How to represent large constant sets?
Posted: Sun Mar 02, 2025 3:34 pm
Hi all,
my libc effort has grown far enough to require me to implement part of Unicode for the wctype functions. The isw* functions are basically just asking if a number is in a set. And I am wondering how to represent those large but eclectic sets I have to carve out of Unicode. How to do it in a way that it doesn't eat overly much memory and can still be queried quickly.
My initial idea is to use run-length encoding. Since we just enumerate a part of the natural numbers, I simply write down how many codepoints are not in the set, starting from 0, then how many are from that point on, and then back to how many are not. Each number is encoded as ULEB128 to allow dense packing without limiting the length. So for the alphabetic characters, the list would start with 65, 26, 5, 26, ... (because the first 65 code points starting from 0 are all not alphabetic, then come 26 that are, then come 5 that aren't, then another 26 that are, and so on).
This is simple and relatively densely packed (I'll check again how big the alphabetic list was, but I think it was 2kB or so), but to query whether a number is in the set, I can only iterate over the list, summing up entries until I exceed the queried number. It's not the worst thing in the world, but I wonder if I can do better.
The obvious alternative is a bit field. But for Unicode, that would be 136kB in size, per category. I could condense it down, since not all planes are equally densely packed, then it would only be 8kB per plane and category. Since of the 17 defined planes, only the first 4 contain alphabetic characters, that would only be 32kB for the alphabetic list. But I am worried about the list of printing characters, since that is most Unicode.
Another question is how to implement case folding. See, my above scheme can also be understood as defining a set in terms of ranges by providing two numbers: The offset of the range (relative to the end of the previous) and the length of the range. I can implement case folding by extending the idea: A casefold range is defined as a triplet: The offset of the range, the length of the range, and the distance between upper case and lower case characters. But again, this means that to casefold a character is to iterate over the whole thing. Ideas?

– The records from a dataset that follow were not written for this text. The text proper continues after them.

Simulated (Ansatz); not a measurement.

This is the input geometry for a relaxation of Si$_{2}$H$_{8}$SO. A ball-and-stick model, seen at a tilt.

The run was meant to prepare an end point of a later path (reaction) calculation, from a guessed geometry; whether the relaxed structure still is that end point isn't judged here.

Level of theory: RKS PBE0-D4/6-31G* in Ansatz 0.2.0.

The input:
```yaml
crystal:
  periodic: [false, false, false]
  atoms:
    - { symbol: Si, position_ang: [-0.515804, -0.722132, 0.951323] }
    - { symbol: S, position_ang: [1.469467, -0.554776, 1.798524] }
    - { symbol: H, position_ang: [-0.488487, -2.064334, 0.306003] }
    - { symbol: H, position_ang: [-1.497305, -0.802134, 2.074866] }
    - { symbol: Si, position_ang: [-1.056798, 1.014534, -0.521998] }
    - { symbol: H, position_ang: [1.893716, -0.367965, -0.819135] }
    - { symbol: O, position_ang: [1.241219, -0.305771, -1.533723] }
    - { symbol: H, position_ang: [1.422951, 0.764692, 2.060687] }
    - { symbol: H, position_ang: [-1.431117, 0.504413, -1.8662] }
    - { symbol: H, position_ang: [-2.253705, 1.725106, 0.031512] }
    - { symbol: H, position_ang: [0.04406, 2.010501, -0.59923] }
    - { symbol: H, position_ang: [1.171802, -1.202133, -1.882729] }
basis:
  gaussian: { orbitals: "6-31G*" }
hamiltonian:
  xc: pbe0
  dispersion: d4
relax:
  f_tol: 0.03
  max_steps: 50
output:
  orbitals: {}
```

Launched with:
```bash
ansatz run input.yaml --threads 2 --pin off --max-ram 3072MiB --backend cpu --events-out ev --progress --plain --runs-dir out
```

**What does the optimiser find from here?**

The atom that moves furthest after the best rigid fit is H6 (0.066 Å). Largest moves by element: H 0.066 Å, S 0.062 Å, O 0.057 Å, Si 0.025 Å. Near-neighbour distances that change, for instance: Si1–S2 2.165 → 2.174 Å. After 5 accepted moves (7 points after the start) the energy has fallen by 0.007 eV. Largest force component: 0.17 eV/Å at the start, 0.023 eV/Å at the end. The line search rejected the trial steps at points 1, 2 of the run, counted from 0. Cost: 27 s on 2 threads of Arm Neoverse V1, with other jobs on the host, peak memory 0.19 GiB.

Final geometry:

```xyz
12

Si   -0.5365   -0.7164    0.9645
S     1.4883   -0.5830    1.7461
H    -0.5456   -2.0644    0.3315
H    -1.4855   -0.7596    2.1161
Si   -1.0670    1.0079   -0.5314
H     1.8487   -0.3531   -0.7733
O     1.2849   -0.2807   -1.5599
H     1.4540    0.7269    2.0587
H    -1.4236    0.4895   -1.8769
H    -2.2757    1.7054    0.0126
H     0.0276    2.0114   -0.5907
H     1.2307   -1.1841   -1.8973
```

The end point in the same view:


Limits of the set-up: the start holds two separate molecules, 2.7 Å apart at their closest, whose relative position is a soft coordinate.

my libc effort has grown far enough to require me to implement part of Unicode for the wctype functions. The isw* functions are basically just asking if a number is in a set. And I am wondering how to represent those large but eclectic sets I have to carve out of Unicode. How to do it in a way that it doesn't eat overly much memory and can still be queried quickly.
My initial idea is to use run-length encoding. Since we just enumerate a part of the natural numbers, I simply write down how many codepoints are not in the set, starting from 0, then how many are from that point on, and then back to how many are not. Each number is encoded as ULEB128 to allow dense packing without limiting the length. So for the alphabetic characters, the list would start with 65, 26, 5, 26, ... (because the first 65 code points starting from 0 are all not alphabetic, then come 26 that are, then come 5 that aren't, then another 26 that are, and so on).
This is simple and relatively densely packed (I'll check again how big the alphabetic list was, but I think it was 2kB or so), but to query whether a number is in the set, I can only iterate over the list, summing up entries until I exceed the queried number. It's not the worst thing in the world, but I wonder if I can do better.
The obvious alternative is a bit field. But for Unicode, that would be 136kB in size, per category. I could condense it down, since not all planes are equally densely packed, then it would only be 8kB per plane and category. Since of the 17 defined planes, only the first 4 contain alphabetic characters, that would only be 32kB for the alphabetic list. But I am worried about the list of printing characters, since that is most Unicode.
Another question is how to implement case folding. See, my above scheme can also be understood as defining a set in terms of ranges by providing two numbers: The offset of the range (relative to the end of the previous) and the length of the range. I can implement case folding by extending the idea: A casefold range is defined as a triplet: The offset of the range, the length of the range, and the distance between upper case and lower case characters. But again, this means that to casefold a character is to iterate over the whole thing. Ideas?